When a woman in 2002 wrote a New York Times Magazine article on Americans adopting Ethiopian children, she mentioned my family, which has two Ethiopian boys.
Just before the story was to be printed, someone from the newspaper called me, a “fact checker” who asked several questions trying to ensure that the story would be accurate and that no wrong information would leak into the account.
Whatever commitment the NYT has had toward accuracy and truth, however, has disappeared into the maw of modern identity politics. From Duke Lacrosse to promoting Nancy MacLean’s false allegations about the Nobel-winning economist James Buchanan, the newspaper has taken the view that all truth must fit within a leftist political narrative, and if the facts don’t match the narrative, the paper doubles down in what Murray N. Rothbard once called the progressives’ “war with nature.”
In the opening sentence of his 1871 path-breaking Principles of Economics Carl Menger writes: “All things are subject to the law of cause and effect. This great principle knows no exception, and we would search in vain in the realm of experience for an example to the contrary.” With its highly-publicized and controversial Project 1619, the New York Times has violated Menger’s rule by turning cause-and-effect upside down and in the process, the paper dishonestly rewrites history.
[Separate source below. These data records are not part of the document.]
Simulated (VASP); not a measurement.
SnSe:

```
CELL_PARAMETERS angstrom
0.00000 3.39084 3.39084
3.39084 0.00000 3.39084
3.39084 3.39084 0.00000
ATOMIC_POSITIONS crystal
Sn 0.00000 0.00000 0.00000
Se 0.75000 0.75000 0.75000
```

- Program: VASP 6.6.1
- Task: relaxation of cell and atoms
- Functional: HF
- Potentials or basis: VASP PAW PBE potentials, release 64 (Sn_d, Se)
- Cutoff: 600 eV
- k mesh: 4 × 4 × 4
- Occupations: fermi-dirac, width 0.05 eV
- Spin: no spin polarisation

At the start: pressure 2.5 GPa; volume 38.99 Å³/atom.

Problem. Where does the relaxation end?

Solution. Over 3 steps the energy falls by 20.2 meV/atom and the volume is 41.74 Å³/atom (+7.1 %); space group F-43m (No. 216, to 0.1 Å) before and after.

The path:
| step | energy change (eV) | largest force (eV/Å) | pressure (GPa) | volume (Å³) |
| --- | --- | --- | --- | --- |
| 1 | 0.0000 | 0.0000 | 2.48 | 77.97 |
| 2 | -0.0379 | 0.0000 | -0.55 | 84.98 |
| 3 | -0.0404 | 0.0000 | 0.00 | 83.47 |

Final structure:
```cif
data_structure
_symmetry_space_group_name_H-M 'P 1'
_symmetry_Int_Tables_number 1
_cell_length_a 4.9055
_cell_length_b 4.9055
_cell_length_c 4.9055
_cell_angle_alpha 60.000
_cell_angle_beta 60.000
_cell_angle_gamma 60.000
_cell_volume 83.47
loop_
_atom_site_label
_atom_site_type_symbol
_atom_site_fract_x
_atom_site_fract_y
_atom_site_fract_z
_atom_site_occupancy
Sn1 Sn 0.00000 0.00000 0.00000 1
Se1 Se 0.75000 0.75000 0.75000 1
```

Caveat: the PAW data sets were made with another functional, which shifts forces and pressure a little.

I have no problem with taking a hard look at the history and long-lasting effects that black chattel slavery has had upon the United States. If we agree that slavery brought a host of social ills, then the year 1619 is significant to U.S. History, as it was when the first Africans (who were indentured servants) were brought to Jamestown in Virginia. One need not exaggerate to say that the slave system which developed here was hellish, and there is no sanitizing or justifying it. However, the NYT in its Project 1619 series has done much more than simply exaggerate slavery’s effects on the country; instead, the paper has made outlandish claims that easily are shown to be untrue – and when someone points out a falsehood, the paper’s allies Tweet out a storm of abuse aimed at the truth-telling “heretic.”
Perhaps the most bizarre claims are made by Princeton University sociologist Matthew Desmond, who declared that slavery was the bedrock of capitalism, and that nearly every modern business practice, including double-entry bookkeeping, is the product of American black chattel slavery. Writes Desmond:
Slavery was undeniably a font of phenomenal wealth. By the eve of the Civil War, the Mississippi Valley was home to more millionaires per capita than anywhere else in the United States. Cotton grown and picked by enslaved workers was the nation’s most valuable export. The combined value of enslaved people exceeded that of all the railroads and factories in the nation. New Orleans boasted a denser concentration of banking capital than New York City. What made the cotton economy boom in the United States, and not in all the other far-flung parts of the world with climates and soil suitable to the crop, was our nation’s unflinching willingness to use violence on nonwhite people and to exert its will on seemingly endless supplies of land and labor. Given the choice between modernity and barbarism, prosperity and poverty, lawfulness and cruelty, democracy and totalitarianism, America chose all of the above. (Emphasis mine)
While “woke” progressives would not think Desmond’s statement to be even controversial, it is filled with untruths and thoroughly violates Menger’s dictum on cause-and-effect. The first part of the paragraph is true, in that cotton was the single most valuable export from the United States. The greatest amount of tariff taxes collected for the U.S. Treasury came from southern ports, as cotton exports paid for importation of European and British goods. Furthermore, cotton helped produce wealthy plantation owners, and most of those men owned slaves.
The following sentence, however, is troublesome on many fronts: “What made the cotton economy boom in the United States, and not in all the other far-flung parts of the world with climates and soil suitable to the crop, was our nation’s unflinching willingness to use violence on nonwhite people and to exert its will on seemingly endless supplies of land and labor.”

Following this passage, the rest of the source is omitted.